We can pass by const reference to avoid unintentional changes.
We can return multiple values from a function.
Disadvantages of passing by reference:
Because a non-const reference can not be made to a literal or an expression, reference arguments must be normal variables.
It can be hard to tell whether a parameter passed by reference is meant to be input, output, or both.
It’s impossible to tell from the function call that the argument may change. An argument passed by value and passed by reference looks the same. We can only tell whether an argument is passed by value or reference by looking at the function declaration. This can lead to situations where the programmer does not realize a function will change the value of the argument.
Because references are typically implemented by C++ using pointers, and dereferencing a pointer is slower than accessing it directly, accessing values passed by reference is slower than accessing values passed by value.
Sources:
http://www.learncpp.com/cpp-tutorial/73-passing-arguments-by-reference/
http://www.functionx.com/cppcli/functions/Lesson10b.htm
https://en.wikibooks.org/wiki/C++_Programming/Code/Statements/Functions
There is already a good answer (imho worth accepting). However, I would like to give a more basic answer, as it seems like you encountered passing by reference for the first time:
This function:
void foo(int x){x +=1;}
can do anything with the value of the passed (by value) parameter, but it has no chance to return anything to the caller, i.e. the x+=1 has practically no effect at all.
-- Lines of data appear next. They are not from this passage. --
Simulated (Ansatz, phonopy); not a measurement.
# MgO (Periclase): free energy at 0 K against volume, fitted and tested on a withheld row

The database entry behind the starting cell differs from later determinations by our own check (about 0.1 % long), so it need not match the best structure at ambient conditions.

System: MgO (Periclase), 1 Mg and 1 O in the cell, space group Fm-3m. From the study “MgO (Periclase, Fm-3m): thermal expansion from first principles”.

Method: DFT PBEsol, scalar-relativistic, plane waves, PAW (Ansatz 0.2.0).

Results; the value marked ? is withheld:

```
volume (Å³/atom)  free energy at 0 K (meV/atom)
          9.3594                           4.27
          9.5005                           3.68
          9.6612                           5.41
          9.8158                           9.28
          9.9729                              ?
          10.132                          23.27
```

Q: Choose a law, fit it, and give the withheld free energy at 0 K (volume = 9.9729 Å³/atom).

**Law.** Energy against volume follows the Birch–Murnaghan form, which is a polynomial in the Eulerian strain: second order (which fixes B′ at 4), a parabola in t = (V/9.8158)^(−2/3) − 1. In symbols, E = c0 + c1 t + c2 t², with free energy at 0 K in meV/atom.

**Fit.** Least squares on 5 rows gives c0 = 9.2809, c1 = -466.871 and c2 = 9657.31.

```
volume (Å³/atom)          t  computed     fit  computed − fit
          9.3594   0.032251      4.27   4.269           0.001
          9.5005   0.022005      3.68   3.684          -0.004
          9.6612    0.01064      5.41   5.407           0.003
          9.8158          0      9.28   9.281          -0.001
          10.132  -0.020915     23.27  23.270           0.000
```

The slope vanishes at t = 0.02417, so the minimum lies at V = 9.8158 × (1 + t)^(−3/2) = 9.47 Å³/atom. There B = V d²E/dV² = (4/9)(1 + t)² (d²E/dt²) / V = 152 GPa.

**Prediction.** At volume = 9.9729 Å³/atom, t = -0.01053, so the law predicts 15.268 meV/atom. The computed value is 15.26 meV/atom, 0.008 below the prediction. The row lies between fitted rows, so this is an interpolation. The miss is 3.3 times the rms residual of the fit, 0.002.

On the other hand, this function:
void bar(int& x){x +=1;}
gets not only the value, but it is working on the actual variable that you pass as parameter (by reference). Thus the x+=1 has an effect also outside of the function.
Both functions in action:
int main(){
int a = 1;
foo(a); // foo gets a copy of a and increments its value
// a is still 1
bar(a); // bar directly increments the value of a
// a is now 2
}
This is the main difference of passing a parameters by reference (bar) vs passing by value (foo). The main advantage of passing by reference is that the value of the parameter needs not to be copied. (This is whypassing by value is usually done with a const reference. Passing a const reference is like passing the value because the value cannot be changed even if actually a reference is passed.) However, for more details I refer to Rohits answer.
int &a is a reference to any parameter passed to that function, You should always think of references as Alias to a variable (it is similar to a const pointer).
If your reference is not const you are allowed to changed and therefore change the content of the original variable.
It is useful for many reason first of all it can improve performances by avoiding doing copies when passing a parameter by reference, and it is also useful if you have a function that your expecting to return multiple results for example =:
int f (int &a,int &b,int &c,int&d);
int main
{
int first,second,third,result;
result = f(first,third,result);
}
All your int variables can be change within you function.
This happens when compiling the following code in Visual Studio 2010. My question is: the C++ compiler will warn if a function return the address of a local variable, but why doesn't it warn when returning a local reference to a local variable?
Is it still wrong (returning a local reference to a local variable), but just that the compiler couldn't detect it? Examining the addresses of 'num' and 'r' reveal that they share the same memory location.
#include <iostream>
using namespace std;
int & intReference() {
int num = 5;
int &r = num;
cout << "\nAddress of num: " << #
//return num; // Compiler warning: C4172: returning address of local variable or temporary
return r; // No warning?
}
void main() {
int &k = intReference();
cout << "\nk = " << k; // 5
cout << "\nAddress of k: " << &k; // same address as num
char c;
cin.get(c);
}
Yes it's still wrong.
The compiler cannot detect all cases where you're doing dangerous (or illegal) things. It warns when it does find them, but it can't identify all cases (and doesn't have to).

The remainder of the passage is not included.